Faith with works is profitable. We are called to be profitable people.
Lessons And Applications
- We should apply what we believe. If we believe it is more blessed to give than to receive, then we ought to give, don’t you think? Men, if we believe that we ought to love our wives as Christ loved the church, then we ought to lay down our lives for our wives, right?
- We must not love our children or our parents or our spouses more than we love God. Whenever there is a conflict between what our loved ones want and what God says, we must obey God, not our loved ones. Fortunately this conflict doesn’t happen every minute, but it will happen in all our lives, especially with children. Children want things that are contrary to God’s Word and as long as they live under our roofs, we need to guide them by God’s Word, not by what the other kids get to do.
- We must not mix up obedience as the condition for blessings with faith as the condition for everlasting life.
- When we obey God, He blesses us. Obedience is thus always in our best interests. The idea that rebelling against God would be a good way to live is ridiculous. Where there are what the author of Hebrews calls “the passing pleasures of sin,” they are very short-lived and the pain that follows last a whole lot longer.
- The promise God made to Abraham is still in effect. One day soon Israel will become a believing nation and the Lord will return and rescue her. The Kingdom is coming soon. Jesus will rule from Jerusalem both during the Millennium and on the New Earth forever.
Conclusion
When God tested Abraham with a very difficult test, Abraham obeyed.
We too will be tested often in our lives. Our tests will not be quite this big. But we will have major tests too.
God will bless us if we obey him in our times of testing. Having the right perspective, like Abraham did, is the key to victory.

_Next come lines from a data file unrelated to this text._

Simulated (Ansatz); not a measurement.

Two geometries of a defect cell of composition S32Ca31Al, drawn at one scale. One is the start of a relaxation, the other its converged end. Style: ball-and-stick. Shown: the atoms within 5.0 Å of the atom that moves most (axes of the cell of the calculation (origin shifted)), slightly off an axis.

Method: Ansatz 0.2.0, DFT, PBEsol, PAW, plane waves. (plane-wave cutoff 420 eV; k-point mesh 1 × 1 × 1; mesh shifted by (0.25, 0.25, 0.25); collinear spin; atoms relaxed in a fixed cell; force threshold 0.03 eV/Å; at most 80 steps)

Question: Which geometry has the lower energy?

Abraham practiced the truth of 2 Cor 5:7. He walked by faith, not by sight, when this test came. He knew God was able to raise his son from the dead, and he believed he would if God required him to go through with the sacrifice. God had made a promise of descendants through Isaac. Thus God would fulfill His promise.
May we too walk by faith in what God has promised, even if what we see today is not yet the fulfillment. Our world is not the righteous one which is promised. But it is coming. In the meantime, let’s obey God because we love Him and because we know He blesses obedience.